Later Life Lending 55+
Retirement Interest Only Mortgages
Even if you’ve been financially secure throughout your life, there are still important decisions you’ll have to make in your later years. Primarily your initial thoughts would be with regards to pensions and who you would want to leave you estate to by means of preparing a will. More frequently now we are seeing that people are seeking to remortgage or possibly refinance their home.
A retirement interest-only mortgage is only available on your main residence and is very similar to a standard interest only mortgage except the loan is usually only paid off when you die, move into long term care or sell your home. The only thing you have to be able to prove is that you can afford the monthly interest repayments.
While there’s no minimum age requirement, retirement interest-only mortgages are generally aimed at older borrowers, such as the over 55s, over 60s and pensioners who might find them easier to qualify for than a typical interest-only mortgage.
Retirement Interest Only Mortgage
What is a retirement interest-only mortgage (RIO)?
Retirement-interest only mortgages (RIOs) are a relatively new set of products designed to help older borrowers who may struggle to get a standard residential mortgage. They allow you to borrow against your property and only pay back the interest (and not the loan itself) each month. RIOs are very similar to standard interest-only mortgages but there are some key differences. With most RIO mortgages, you only repay the loan when you sell your property, move into residential care or die. But some retirement-interest only mortgages carry terms like a regular mortgage, meaning you either pay them back after a set number of years or when you reach a certain age - 90, for example. Rather than the onerous steps you have to take to prove your income with a standard residential mortgage, you only have to prove that you can afford the interest. Some retirement interest-only mortgages allow you to repay some capital as well as interest. This will cut down the size of your loan over time, meaning that more of your property can be passed onto your loved ones.
How much can I borrow with a retirement interest-only mortgage?
Each lender has different limits on how much you can borrow against your property. If you're borrowing on an interest-only basis, you're likely to be able to borrow less than if you get a deal where you also pay down the loan. For example, you might be able to borrow 50% of the value of your property on an interest-only basis, or 65% on a capital repayment basis. There will be other requirements, too, such as a minimum property value, minimum income and minimum loan size. The amount you can borrow will be based upon an affordability assessment, looking at your income and outgoings to make sure you can keep up repayments once your only sources of income are from pensions, savings or investments, and not employment. We've explained this in detail further down the page.

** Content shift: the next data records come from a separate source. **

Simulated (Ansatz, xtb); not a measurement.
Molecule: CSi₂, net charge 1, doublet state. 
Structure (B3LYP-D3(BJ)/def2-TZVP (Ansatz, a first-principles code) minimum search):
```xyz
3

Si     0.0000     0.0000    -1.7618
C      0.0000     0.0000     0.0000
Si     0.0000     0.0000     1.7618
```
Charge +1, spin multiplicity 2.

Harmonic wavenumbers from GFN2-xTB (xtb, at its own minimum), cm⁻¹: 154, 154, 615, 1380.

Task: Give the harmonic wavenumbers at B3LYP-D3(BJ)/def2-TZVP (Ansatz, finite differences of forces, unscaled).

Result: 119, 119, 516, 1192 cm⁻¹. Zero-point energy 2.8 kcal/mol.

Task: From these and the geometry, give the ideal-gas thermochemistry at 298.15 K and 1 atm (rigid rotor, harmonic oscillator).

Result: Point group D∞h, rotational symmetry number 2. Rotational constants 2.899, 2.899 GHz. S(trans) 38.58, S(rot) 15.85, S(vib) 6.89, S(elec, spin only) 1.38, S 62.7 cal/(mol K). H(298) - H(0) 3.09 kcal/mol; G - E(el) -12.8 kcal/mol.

Who offers retirement mortgages for older borrowers?
Increasing numbers of mortgage lenders have launched deals specifically aimed at older borrowers, as they begin to recognise that traditional mortgage products may not meet the needs of this demographic.
Why might you need a mortgage when you're older?
We are all living and working for longer, but getting hold of a mortgage in your 60s and above can be extremely tough. However, as the list above demonstrates, lenders are increasingly taking a more considered approach when lending to older people. There are many reasons why older borrowers might want to take out a mortgage: To purchase a retirement property which better suits your needs as you get older. To release cash from your property to top up your pension income. To gift money to a loved one to help them purchase a property. Another big motivation for some older borrowers is to remortgage away from their existing interest-only mortgage.
Can I get a 'retirement mortgage'?
Lenders consider two different ages when you apply for a mortgage. The first is your age at the time of application. The other is the age you will be at the end of the mortgage, when the debt will be fully repaid. In the past, lenders have been uncomfortable about lending to borrowers into their retirement years. This was in part due to the tougher affordability tests lenders have to carry out on borrowers following the credit crunch, which force them to look closely at income and expenditure. While this situation is improving, as lenders begin to adapt to the fact we are all living and working longer, it’s true to say that many lenders have an upper age cap which they will not consider lending beyond.
How can older mortgage borrowers prove their income?
In order to check that you can afford a mortgage in retirement, lenders will carry out a variety of different checks. These vary between lenders.
If retirement is more than 10 years away, your current income is used to calculate affordability, but it requires evidence of your pension planning beyond the state pension, such as a pension statement.
Retirement interest-only mortgage vs equity release Retirement interest-only mortgages
RIO mortgages share some similarities to equity release, in that they both allow you to tap into your property's value you to access cash. With equity release, you borrow a portion of the property’s value, but are not required to make monthly repayments (although some deals now allow you to do this). Instead, the debt is repaid once you die or move into long-term care and the property is sold. These products are typically called 'lifetime mortgages'. Because you don’t make repayments, the debt grows over time and can erode the value of your property. This is not the case with a retirement interest-only mortgage.
With equity release, there will be less equity in your property to pass onto your family after you've died than with a RIO mortgage.